This is without doubt the best thing to come out of NZ since Russell Crowe, who is himself proof of the fact that we are essentially the same country.
Of course, there is an eternal caveat for whatever Rusty’s done lately – win an Oscar and he’s Aussie as Vegemite; throw a phone and he’s an instant All Black – but that is entirely the point. We already share our culture and our citizens so freely that no one really knows who’s from where anymore anyway.
And no, before you ask, I have never actually been to New Zealand, although I did go out with a beautiful girl from Wellington for a few months in the 1990s. The fact that she dumped me and crushed my heart should only serve as yet more proof of my incorruptible journalistic integrity.
Indeed, like most brilliant ideas, it is utterly banal. Instead of looking for reasons why Australia and New Zealand should become the same country, it takes about five seconds to realise there are virtually no reasons why we shouldn’t.
In fact, for a while during Australia’s journey to nationhood, it seemed far more likely that New Zealand would become a state than Western Australia. Indeed, there is still a provision in the Australian Constitution for New Zealand to join the Federation – as I’m sure all our newly minted constitutional scholars would be fully aware.
This means that according to the letter of our magnificent and elegantly flexible founding document, New Zealand is more constitutionally entrenched in Australian politics than the office of Prime Minister.
And why wouldn’t it be? Our European roots are entirely homogenous, with both of us “discovered” by Captain Cook, while we both still wrestle with our relationship with those who in fact came long before.
Indeed, on this measure, Australia has massive bragging rights: Our First Nations people beat the Maori to their respective lands by approximately 60,000 years – give or take.
Doubtless we could both learn a lot from each other on that front, but let’s get to the fun stuff.
Firstly, if we were a united nation of Australasia, neither of us would ever lose a Bledisloe Cup.

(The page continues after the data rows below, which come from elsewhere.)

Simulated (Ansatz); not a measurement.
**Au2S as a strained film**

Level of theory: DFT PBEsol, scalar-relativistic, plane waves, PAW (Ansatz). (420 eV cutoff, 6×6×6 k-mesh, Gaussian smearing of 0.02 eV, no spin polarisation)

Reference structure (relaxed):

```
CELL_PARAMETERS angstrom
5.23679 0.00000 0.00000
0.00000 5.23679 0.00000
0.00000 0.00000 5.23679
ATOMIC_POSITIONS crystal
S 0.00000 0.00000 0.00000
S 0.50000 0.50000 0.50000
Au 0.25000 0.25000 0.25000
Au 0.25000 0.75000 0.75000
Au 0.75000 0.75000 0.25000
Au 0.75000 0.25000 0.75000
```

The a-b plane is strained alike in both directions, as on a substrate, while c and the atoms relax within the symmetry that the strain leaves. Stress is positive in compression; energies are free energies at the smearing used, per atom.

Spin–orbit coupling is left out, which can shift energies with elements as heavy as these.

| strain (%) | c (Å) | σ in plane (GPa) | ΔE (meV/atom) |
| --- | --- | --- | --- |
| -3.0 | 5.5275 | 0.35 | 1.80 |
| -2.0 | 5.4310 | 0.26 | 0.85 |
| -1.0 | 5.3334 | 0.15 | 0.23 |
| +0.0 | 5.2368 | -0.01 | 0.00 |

But if you think that would take any of the passion or heat out of such landmark contests, just look at the State of Origin. You always hate the ones you love.
And New Zealanders are basically the same as us anyway, and certainly no more different than Tasmanians are to Territorians or Manly residents are to all the Poms who flock in to bitch about the cricket.
Citizens of both our countries flit back and forth all day every day, jumping immigration queues and swapping aged care pensions with rare abandon. None of it bothers us. None of it matters.
We also both essentially share the same currency, although of course the NZ dollar is always a bit more piss-weak than ours, as it should be.
The only arguable minuscule difference between New Zealanders and us is that they’re a bit more woke and they talk funny.
In other words, they’re just like Victorians – and we haven’t got rid of them, despite intense provocation.
So why not bring the happy little hobbits on board? At worst, no one would notice any difference and at best, they would finally have a functional defence force.
As for the flag, it’s a no-brainer. We use the Eureka flag – that mighty standard of freedom fighters, workers, right-wing fascists and card-carrying communists. It’s been co-opted by so many crusaders and crazies it’s high time we took it back.
And it is a symbol that is fundamentally the great Southern Cross, which already holds pride of place on both our flags, and in the real world is just stars in the sky.
In the most improbably perfect way, it sits both physically and metaphysically above politics, race and religion. A simple, eternal and universal sign of who and where we are.
Australia and New Zealand should be one for the simple reason that we already are one.
Whatever differences we have are more akin to sibling rivalries than foreign powers.
Indeed, the only reason we haven’t come together sooner is because we have always acted in concert with each other anyway.
The world is a big and scary place. ANZAC Diggers helped see off the worst of those fears in the first half of the last century.
Today, in the autumn of the long peace, a host of unforeseeable new challenges linger just below the horizon.
How good would it be if we faced them with our brothers and sisters in arms – or, even better, without need for arms at all.